Title: Input encoding Post by: sciurius on December 27, 2018, 12:32:56 PM A footnote in the documentation reads:
Quote MMA is pretty open about the “encoding” of the file, but to keep Python 3.x happy you should use “cp1252” (a standard Windows format). Can you elaborate on this apparent restriction? Title: Re: Input encoding Post by: bvdp on December 27, 2018, 04:02:53 PM A footnote in the documentation reads: Quote MMA is pretty open about the “encoding” of the file, but to keep Python 3.x happy you should use “cp1252” (a standard Windows format). Can you elaborate on this apparent restriction? It's pretty much just a matter of what the various routines which do character conversions are happy with. If you prepare your input files with what we used to call ASCII or Latin8 you'll be fine. If you want more details than my little brain can provide, a starting point is: https://en.wikipedia.org/wiki/Windows-1252 MMA will get upset and probably crash and burn and delete all the data on the servers in Washington, DC if it encounters non-ascii data in it's input ... but, for the most part it's nothing to worry about :) Title: Re: Input encoding Post by: sciurius on December 28, 2018, 02:35:13 PM So far I've been unable to delete all the data on the servers in Washington 8).

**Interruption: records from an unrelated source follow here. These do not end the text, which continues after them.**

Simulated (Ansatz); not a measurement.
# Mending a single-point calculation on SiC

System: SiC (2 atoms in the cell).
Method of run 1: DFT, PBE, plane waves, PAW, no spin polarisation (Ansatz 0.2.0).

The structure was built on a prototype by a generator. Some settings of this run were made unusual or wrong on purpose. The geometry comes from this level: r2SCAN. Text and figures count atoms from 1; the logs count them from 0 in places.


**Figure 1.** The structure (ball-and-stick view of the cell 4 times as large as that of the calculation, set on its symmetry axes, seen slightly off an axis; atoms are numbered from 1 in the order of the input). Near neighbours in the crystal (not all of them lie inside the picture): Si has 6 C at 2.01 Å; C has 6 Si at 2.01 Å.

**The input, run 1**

There are three places where the cp1252 encoding is enforced:
I'll try to work out some enhancements. Now if only we had a git repo ;D. Title: Re: Input encoding Post by: bvdp on December 28, 2018, 05:31:22 PM Until I converted MMA to work in both python 2 and 3 there was no encoding at all. It's really just a "problem" with python3.x :)
However, I don't see it really being that much of a problem. - when opening source files in PY3 one really does need to guess as to the nature of the file. I don't think that restricting to a "latin 8" type of character set is a big deal. If non-english characters are needed, they can be inserted as multi byte things. - I really don't have any access to non-latin8 data. But, it might be a thought to have an environment variable "MMA_ENCODING" and to insert that for encoding values in the 3 locations where it is used. At least I'd be off the hook if there are any problems :) Easy enough to do at this end: Just look for the variable and save it in globals and then insert it when needed. I think I picked cp1252 as a "reasonable value to use". |